Can You Sell Books With No Words On Amazon KDP?

sell a book with no words

Can you imagine that there is a lucrative market for books with no words?

Well, in fact, a wordless picture book or even a book of blank pages can earn far more than you are making from your fiction book of 100,000 words.

If you are a self-publishing author, it is easy to forget that Amazon sells a lot of products apart from books.

Listing your books for sale is only a tiny part of what Amazon sells. It sells everything from home-delivered groceries to complex security installations.

How do books with no words make money?

For people who understand how Amazon works, planning to sell a book is the same as planning to sell a camping tent.

They have a totally reverse logic to an author.
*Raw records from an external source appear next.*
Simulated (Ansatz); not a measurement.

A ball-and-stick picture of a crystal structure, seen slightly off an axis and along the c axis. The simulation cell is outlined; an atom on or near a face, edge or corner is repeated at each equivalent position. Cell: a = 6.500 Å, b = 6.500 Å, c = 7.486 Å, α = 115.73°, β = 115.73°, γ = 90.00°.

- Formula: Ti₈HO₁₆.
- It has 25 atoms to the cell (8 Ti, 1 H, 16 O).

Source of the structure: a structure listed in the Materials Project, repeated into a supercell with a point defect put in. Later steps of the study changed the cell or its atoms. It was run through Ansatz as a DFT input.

An author writes a book and then hopes people will buy it.

An experienced Amazon marketer will research what people want to read and buy and then write it.

There are plenty of buyers for low-content books such as personal journals, picture books, coloring books, and diaries.

It is very easy to produce print-on-demand books to satisfy these buyers.

If you set the price right and find the right book listings, selling blank books on Amazon can be a winner.

Writing a book you want to sell and then publishing and listing it on Amazon is the antithesis of clever marketing.

Do you want to start selling your books on Amazon?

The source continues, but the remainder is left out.